JASON is the main vehicle, with manipulator arms, plenty of sample storage space (the fluid sampler is on the back and I don’t have a photo of it, but you can see the
milk crates and bungee cords high-tech sample storage units on the front). With JASON, we can sample fluids and return them to the surface; take samples of rocks and animals; and deploy and retrieve monitoring equipment.
It takes six trailer-trucks of equipment and a very skilled team to operate JASON, and when it’s in the water it’s a 24-hour operation until it returns. That means we scientists (separate from the JASON team) are on 4-on, 8-off watches for science operations, data logging (90% of which is “started sample”, “ended sample”, and “starfish”) and video logging (A.K.A. Turning On The DVD Recorders, because you would be surprised how much science relies on hacking existing technology, especially my favourite hack of all – the JASON Science HD Cam controller.)
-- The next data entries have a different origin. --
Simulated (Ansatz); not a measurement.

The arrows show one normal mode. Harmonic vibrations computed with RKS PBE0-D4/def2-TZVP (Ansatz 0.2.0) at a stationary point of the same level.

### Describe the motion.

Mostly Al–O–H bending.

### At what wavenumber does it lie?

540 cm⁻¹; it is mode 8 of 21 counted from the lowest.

Our shift was 12-4, midday and midnight. On top of processing the samples JASON brought up, this means “cruises” do not involve a lot of sleep. Or relaxation. On the third hand, the food was excellent.
And so we sailed out to sea, parked up, dove JASON 1500m down to the vent sites on the seafloor, and sampled. The short version of our cruise is that we got quite a few samples, did some good science, and had fun when we weren’t stumbling around zombie-eyed. The long version is…well, you’ll see.